When Jimmy Doyle is chosen as a member of a ten-man teen basketball team for an international competition, he is flattered. However, he knows he cannot go away for the summer, as his help is needed in running the family hardware store. His mother, though, convinces Jimmy to use his athletic talents, and he joins the team as they prepare for the tournament. Jimmy soon learns that he must earn the respect of his teammates, especially Augustus LeMay. As the games progress, despite the fact that Jimmy and Augustus discover they have much in common, each realizes there are some differences, which cannot be bridged.
Powerful novels such as this one contain a number of themes. Possible themes to explore in this book include the danger of judging people by their appearances, the necessity of forging relationships despite differences, the difficulty of making tough choices, and the insidious nature of racism. Which theme seems to be the most dominant? The most important? Point to specific examples from the story to support an answer. What other themes are part of this book?
One of the central conflicts of the novel is not quite resolved at the end. Readers are left to wonder about the relationship between Jimmy Doyle and Augustus LeMay. Will the two be able to overcome their differences and become more than simply two gifted athletes who played on the same team? What clues does Klass provide in the last chapter about the nature of this relationship?
By moving the setting of the novel from the familiar (Jimmy's native Missouri, the team training facilities in California) to a foreign country, Klass is better able to demonstrate that racism is pervasive. Project this story into the next century. Would moving the story forward in time change any of the events that occur in the novel? How might this story be different if it were set ten years ago? Fifty?

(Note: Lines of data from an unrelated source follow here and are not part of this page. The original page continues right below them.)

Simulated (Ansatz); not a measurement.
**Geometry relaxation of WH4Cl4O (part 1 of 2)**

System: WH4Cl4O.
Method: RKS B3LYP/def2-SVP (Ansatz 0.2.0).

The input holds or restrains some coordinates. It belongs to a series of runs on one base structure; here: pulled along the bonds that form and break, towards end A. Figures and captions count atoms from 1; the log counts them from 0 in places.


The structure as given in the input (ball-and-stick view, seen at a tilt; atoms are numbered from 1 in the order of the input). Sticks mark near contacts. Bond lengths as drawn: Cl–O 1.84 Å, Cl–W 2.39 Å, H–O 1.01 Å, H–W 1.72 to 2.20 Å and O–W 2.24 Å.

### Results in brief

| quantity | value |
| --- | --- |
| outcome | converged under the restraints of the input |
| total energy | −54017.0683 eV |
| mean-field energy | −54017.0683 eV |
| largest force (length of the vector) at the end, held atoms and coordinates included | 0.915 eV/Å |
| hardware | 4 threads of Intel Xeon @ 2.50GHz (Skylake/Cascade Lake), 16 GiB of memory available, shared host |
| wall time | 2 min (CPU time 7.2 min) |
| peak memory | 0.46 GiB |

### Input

Though Jimmy and Augustus share common traits and circumstances (e.g. they both love basketball, have experienced "the zone," have lost their fathers when they were younger), there are differences that separate them as well. Construct a diagram or other visual representation of the similarities and differences between these two gifted athletes. Which are more important — their similarities or their differences?
- When Augustus refers to Malcolm X, Jimmy's curiosity is aroused. He begins to read and reread The Autobiography of Malcolm X. Augustus states bluntly that Jimmy will not be able to comprehend the book even if he does read it (p.98). What does Augustus mean by this remark? What insight does Jimmy gain from his reading?
- Augustus remarks that there seems to be plenty of money for the government to spend on the military and the space program, but when it comes to education, there is inadequate funding (p.108). Investigate the funding of schools in your area. How is the amount of money spent on schools determined?
- The basketball championship becomes a political issue once the death threat against Augustus is revealed. Discuss other times when sports are politicized, such as during Olympic years.
- The title of this book has many meanings. What are some of those meanings? What danger zones do you face daily? What did you read in this book that helps you overcome the danger zones you face?
- The word "final" is repeated many times in chapter 21 (pp. 207, 208, 209). Locate earlier references to finality. What might Klass be suggesting by this repeated use of the word "final"?
Other books to compare and contrast
Wrestling with Honor, by David Klass (difficult decisions, sports)
The Moves Make the Man, by Bruce Brooks (racism and prejudice)
The Terrorist, by Caroline Cooney (politics of terrorism)
Skinhead, by Jay Bennett (hatred and prejudice)
About the author
David Klass is the author of several books for young adults. Many of those books deal with young men whose involvement in sports leads them to a new awareness of the world in which they live. The American Library Association named Wrestling with Honor as one of the 100 Best Books for Young Adults. Klass lives in New York City and is the son of author Sheila Solomon Klass.